When civil engineer William Jessop and his team completed the canalisation of the River Ouse in 1812 to accommodate Britain’s growing industrial might, little did he know that 200 years later work would begin to transform the area of natural beauty back to its original state.
But that was exactly the challenge facing Royal HaskoningDHV engineers Alexander Lee and Mark Casey who were charged with overseeing the project to reverse the ecological damage caused by work from a bygone age which stifled the natural functioning of the river.
Part of the EU Water Framework Directive (WFD) and funded by Department for Environment, Food and Rural Affairs (Defra), the multi-million pound project to improve fish passage, reduce flooding and restore the natural river and its floodplain started in 2009 with completion set for 2014.
The WFD states that EU member states must aim for Good Ecological Status (GES) by setting objectives for all ground and surface water areas. In 2009 the Environment Agency responded by identifying 15 sites on the River Ouse in Sussex - from Barcombe Mills in the south to Ardingly in the north and including the River Uck which is the main tributary of the Ouse - where water level control structures, such as mills and weirs, were hindering the natural functioning of the river system.
In 2010 Royal HaskoningDHV completed the MORPH strategic pre-feasibility and action plan which identified solutions to river restoration and then, in partnership with the Ouse & Adur Rivers Trust (OART) and the Environment Agency, began an extensive public consultation which included an exhibition and drop-in session attended by an impressive 70 people.
Speaking about the project on behalf of Royal HaskoningDHV, Alexander Lee, said: “There was significant consultation with landowners, local residents and other interested groups to ensure the proposals met their expectations.

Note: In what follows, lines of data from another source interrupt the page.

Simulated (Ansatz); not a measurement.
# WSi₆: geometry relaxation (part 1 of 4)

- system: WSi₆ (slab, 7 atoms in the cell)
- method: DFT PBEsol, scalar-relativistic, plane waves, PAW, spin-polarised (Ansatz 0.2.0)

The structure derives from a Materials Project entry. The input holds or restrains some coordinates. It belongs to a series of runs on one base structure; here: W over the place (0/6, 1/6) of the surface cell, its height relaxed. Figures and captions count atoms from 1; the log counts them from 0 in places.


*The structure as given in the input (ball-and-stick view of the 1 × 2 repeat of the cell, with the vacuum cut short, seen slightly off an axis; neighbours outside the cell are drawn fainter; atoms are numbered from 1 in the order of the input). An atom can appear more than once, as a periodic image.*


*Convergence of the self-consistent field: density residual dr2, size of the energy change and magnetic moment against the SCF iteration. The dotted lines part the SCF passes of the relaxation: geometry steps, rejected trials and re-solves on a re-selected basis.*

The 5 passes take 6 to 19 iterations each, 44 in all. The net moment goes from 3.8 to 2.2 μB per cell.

“The overall project aim is to improve the natural environment and enhance society, and through the consultation process we were able to listen, inform and educate the wider public about the far-reaching benefits of the project, its issues and solutions.”
Work on three of the 13 sites, at Sheffield Park, Sharpsbridge and Buxted Park, began in 2012. Each one was treated as an individual project and each presented its own challenges.
The Sheffield Park site was transformed by excavating a new 400m meandering channel partially along the alignment of an old meander, and reusing 4,000m3 of excavated material to landscape an adjacent meadow. A ford crossing the new meander and an earth bund across the existing channel were also constructed.
At Buxted Park the existing weir was removed and the river bed regraded with gravel placement along a 160m stretch. In addition, willow spiling - a traditional form of riverbank stabilisation - was installed along 180m of the river bank to guard against erosion.
A key environmental benefit of the project is the protection of fish species identified by the UK Biodiversity Action Plan (UK BAP) as a priority.
Thanks to the construction of a rock ramp at the Sharpsbridge site, fish passage is now enabled through a road culvert previously impassable at low flows, allowing migratory species such as sea trout and eels to spawn in the upstream sections of the river.
The appointment of a project-specific communications officer ensured excellent levels of community and stakeholder engagement at each stage of the project.
Royal HaskoningDHV organised a primary school visit to the Buxted Park site during the construction stage and OART arranged for a group of local volunteers to help plant 1,500 trees on the newly created island between the new meander and old river channel at the Sheffield Park site.
Mark Casey, a project manager for Royal HaskoningDHV said: “The successful implementation of this pilot project will generate future opportunities for river and floodplain improvement works.
“The Environment Agency, OART and others plan for further improvement works in other catchments and the lessons learnt regarding the funding, appraisal, design, consultation, construction and ecological successes of this project will be invaluable for other catchment improvements.”
The project was highly commended in the Sustainability and Environmental Management category of the ICE Awards in July 2013. These represent the highest honour for civil engineering excellence, and in this instance recognise the best civil engineering projects across South East England, according to their ability to deliver a real benefit to society through the knowledge, skills and professional expertise of civil engineers.
MORPH received a second award in the Professional category of the Wild Trout Trust Conservation Awards in October 2013. A conservation charity, the Wild Trout Trust focuses on practical work to improve trout habitat across the UK and Ireland, and the awards celebrate the efforts, skills and ingenuity of projects carried out by professionals and grass roots voluntary organisations.
The Judges report said: “The project incorporated a strong ethos of pre-project consultation (with responsive adaptations to feedback) and diligent engagement initiatives. Clever cost controls by rescheduling and redistribution of asset deployment between parallel ongoing projects were also achieved in the face of inhospitable weather conditions during the works. A thorough understanding of river processes, key impacts and winning the support and acceptance from local stakeholders were all crucial factors in this project.”